Figure 5 shows how to add a tuned filter to the transmitter to increase its performance.
Testing and Using
Place the transmitter near an AM or FM radio tuned to a random point of the dial. Press the telegraphic key and adjust P1 to pick up the strongest signal. Take the receiver far from the transmitter to test the range.
Once the transmitter shows it is working well, you can start with your transmissions. An idea to make your transmissions more interesting is placing the transmitter and the receiver in different rooms, as show in figure 6.
To memorize the Morse code, start transmitting only isolated letters and symbols. Find a colleague to transmit or receive. In a second step, you can transmit and receive isolated words. And finally, when you fell you are able to receive any message, transmit and receive complete phrases.
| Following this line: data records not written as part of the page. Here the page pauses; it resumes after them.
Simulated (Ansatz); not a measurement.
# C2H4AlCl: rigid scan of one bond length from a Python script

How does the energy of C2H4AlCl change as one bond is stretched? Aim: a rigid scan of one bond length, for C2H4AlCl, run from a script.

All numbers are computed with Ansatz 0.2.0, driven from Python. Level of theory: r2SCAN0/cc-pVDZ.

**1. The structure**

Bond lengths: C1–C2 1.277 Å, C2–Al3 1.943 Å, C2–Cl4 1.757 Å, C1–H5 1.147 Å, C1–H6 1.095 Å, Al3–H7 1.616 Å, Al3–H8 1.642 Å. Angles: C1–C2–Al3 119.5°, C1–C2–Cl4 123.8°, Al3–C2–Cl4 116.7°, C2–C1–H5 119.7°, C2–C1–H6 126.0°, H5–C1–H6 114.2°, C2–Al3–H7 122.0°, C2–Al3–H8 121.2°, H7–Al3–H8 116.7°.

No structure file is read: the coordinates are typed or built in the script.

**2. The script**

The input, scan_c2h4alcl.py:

Competition and challenges:
1. Give a prize for the highest range project
2. Propose a challenge to the pupils: add a microphone to transmit the voice.
Semiconductors:
CI-1—4093—CMOS Integrated circuit
Q1—BD135—Medium power NPN silicon transistor
Resistors (1/8 W, 5%):
R1—4.7 k ohm—yellow, violet, red
R2—10 k ohm—brown, black, orange
R3—100 ohm—brown, black, brown
P1—47 k ohm—lin or log potentiometer
Capacitors:
C1—100 pF—ceramic
C2—100 nF—ceramic
Other:
M—Telegraphic key
A—Antenna—see previous text
Printed circuit board or proto-board, cell holder, socket for the integrated circuit, box to install the circuit, wires, solder, etc.